UPDATE: 8/15/12 – The FAA rules Cape Wind poses no threat to planes. 6/26/12 – Cape Wind reaches critical deal with local fishermen.

By now, you’ve undoubtedly heard of Cape Wind. And you may have seen that yesterday the project moved one step closer to actually getting built, with an agreement between the state and utilities NStar and Northeast Utilities, that would allow the two to merge in exchange for purchasing 27.5% of Cape Wind’s electricity.

But if you’re fuzzy on the details about Cape Wind, you’re not alone. Here’s everything you need to know to speak intelligently about it:

What is Cape Wind?

Cape Wind is a proposed offshore wind farm to be built on Horseshoe Shoal in Nantucket Sound by Energy Management Inc. (EMI), a private developer. It is expected to be the first of its kind in the U.S.

Cape Wind would include 130 wind turbines about five miles offshore, and would generate up 420 megawatts of power, and 174 megawatts on average, according to EMI. At average output, that equates to 75% of the electricity demand of Cape Cod, Martha’s Vineyard, and Nantucket. A report by Charles River Associates, commissioned by Cape Wind, states that the project could provide 1% of New England’s electricity.

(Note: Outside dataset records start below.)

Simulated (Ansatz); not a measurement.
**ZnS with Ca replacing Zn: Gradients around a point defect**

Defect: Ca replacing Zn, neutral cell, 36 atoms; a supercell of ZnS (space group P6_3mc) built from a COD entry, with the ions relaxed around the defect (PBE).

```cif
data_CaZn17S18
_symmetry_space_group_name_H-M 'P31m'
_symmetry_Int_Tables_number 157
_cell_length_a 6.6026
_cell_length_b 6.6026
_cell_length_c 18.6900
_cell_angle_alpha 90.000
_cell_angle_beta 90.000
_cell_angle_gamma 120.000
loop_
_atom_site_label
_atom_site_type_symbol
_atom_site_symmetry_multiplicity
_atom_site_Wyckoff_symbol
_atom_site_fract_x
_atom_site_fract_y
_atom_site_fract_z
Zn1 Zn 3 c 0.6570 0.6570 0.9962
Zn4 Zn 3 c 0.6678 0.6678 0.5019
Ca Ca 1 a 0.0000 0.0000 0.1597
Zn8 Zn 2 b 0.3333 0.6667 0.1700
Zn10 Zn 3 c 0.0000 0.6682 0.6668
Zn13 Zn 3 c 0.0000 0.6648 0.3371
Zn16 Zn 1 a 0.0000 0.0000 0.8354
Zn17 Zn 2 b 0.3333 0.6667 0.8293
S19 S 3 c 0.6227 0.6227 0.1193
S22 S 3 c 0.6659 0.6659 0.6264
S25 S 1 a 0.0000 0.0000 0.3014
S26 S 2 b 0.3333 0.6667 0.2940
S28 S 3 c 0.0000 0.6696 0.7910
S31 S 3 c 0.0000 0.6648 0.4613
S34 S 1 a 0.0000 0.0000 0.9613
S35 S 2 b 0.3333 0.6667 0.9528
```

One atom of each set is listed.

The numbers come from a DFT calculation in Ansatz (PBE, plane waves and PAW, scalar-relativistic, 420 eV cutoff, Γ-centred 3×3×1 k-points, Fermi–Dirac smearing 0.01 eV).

Why Hasn’t it Been Built Yet?

Regulatory Approval: The project was first proposed in 2001, but has been delayed by the glacial pace of state and federal approval, which is due in large part to the fact that it is the first such project in the U.S. In 2010, Secretary of the Interior Ken Salazar approved the project, clearing the main federal roadblock. Opposition to the project (more on that below) has led to appeals at various points in the process, and aspects of the project’s approval have appeared before the Massachusetts Supreme Judicial Court (SJC) multiple times. Most recently, the SJC upheld a deal between National Grid and Cape Wind for the former to purchase half of the project’s electricity. Cape Wind is expected to receive the green light from the Federal Aviation Commission shortly, which should put it in the clear in terms of regulatory approval.

Finding Buyers and Financiers: In order to attract the project finance required to begin construction, Cape Wind needed to find buyers for the power it would produce. Specifically, it needed long-term contracts – Power Purchase Agreements (PPAs) – with utilities. In 2010, National Grid, one of the state’s largest utilities, agreed to buy half of Cape Wind’s power. With that agreement recently upheld by the state’s Supreme Judicial Court, the project still needed to find buyers for the other half. The announcement yesterday that the soon-to-be-merged NStar and Northeast Utilities would buy another 27.5% makes it substantially easier for the project to attract financing and thereby begin construction. Construction is expected to take about two years.

Why is it Controversial?

A rendering of what Cape Wind would look like from the shore. (Via Cape Wind)

Local Opposition: Much of the opposition to Cape Wind has been from local residents, organized by The Alliance to Protect Nantucket Sound, a nonprofit created specifically to oppose the wind farm. The Alliance points out that views from parts of the shoreline would be changed, which is true (rendering to the right), although whether for the better or the worse is subjective. It also cites a variety of environmental concerns, including the disruption of marine life, as well as public safety and costs (more on that below).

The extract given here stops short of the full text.